First, heres a definition of a rough proposal I've used in examples below, which I've called, for want of a better name, Considered CSSD (CCSSD). Its a clean up and patch of a similar earlier proposal.

- A defeats B if more votes prefer A over B than B prefer over A.
- A challenges B if more than or an equal number of votes prefer A over B than prefer B over A.

- A defeats B by X, where X is equal to the difference between the number of votes that prefer A over B and the number of votes that prefer B over A, if A defeats B.

- A superchalleges B, where A has a supermajority requirement of (X:Y) if the number of votes that prefer A over B multiplied by Y is greater than or equal to the number of votes that prefer B over A multiplied by X.

- A is considered if A superchallenges all options with supermajority requirements less than A.
- A is considered if A challenges B, where B has supermajority requirements greater than or equal to A.

- A has a beatpath to B of strength X, if A and B are considered and A defeats B by X, or if A, B and C are considered and A defeats C by Y and C has a beatpath to B of strength Z, where X is equal to the minimum of Y and Z.

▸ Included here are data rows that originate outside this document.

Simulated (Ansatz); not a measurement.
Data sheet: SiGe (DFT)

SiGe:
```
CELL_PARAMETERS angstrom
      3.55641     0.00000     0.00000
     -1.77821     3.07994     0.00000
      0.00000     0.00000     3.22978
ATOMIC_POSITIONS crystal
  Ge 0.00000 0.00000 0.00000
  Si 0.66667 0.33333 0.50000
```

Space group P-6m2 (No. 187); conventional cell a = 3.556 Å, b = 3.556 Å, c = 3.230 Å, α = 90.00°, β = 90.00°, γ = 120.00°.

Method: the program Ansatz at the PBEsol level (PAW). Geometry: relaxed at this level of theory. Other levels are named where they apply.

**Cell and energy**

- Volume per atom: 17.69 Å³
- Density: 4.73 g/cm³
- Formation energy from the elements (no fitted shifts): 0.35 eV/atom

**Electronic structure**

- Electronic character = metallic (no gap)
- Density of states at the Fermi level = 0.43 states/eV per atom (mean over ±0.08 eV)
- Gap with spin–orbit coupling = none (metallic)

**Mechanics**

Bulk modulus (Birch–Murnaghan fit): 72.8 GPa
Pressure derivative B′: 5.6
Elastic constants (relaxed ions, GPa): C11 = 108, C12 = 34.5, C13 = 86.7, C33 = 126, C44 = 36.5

- A has a beatpath to B of strength 0 if there is no non-zero X such that A has a beatpath to B of strength X.

- A has a beatpath win to B if the largest X such that A has a beatpath to B of X is greater than the largest Y such that B has a beatpath to A of Y.

- A is a finalist if A is considered and there is no B such that B has a beatpath win to A.

- A is a winner if A is a finalist and there is no B such that the casting vote prefers B over A.

I've pieced together an implimentation in Haskell, if anyones interested. I don't know how badly its broken though.

Anyway, heres the results of CCSSD compared to the draft, sprinkled with objectiveness then smothered in opinion.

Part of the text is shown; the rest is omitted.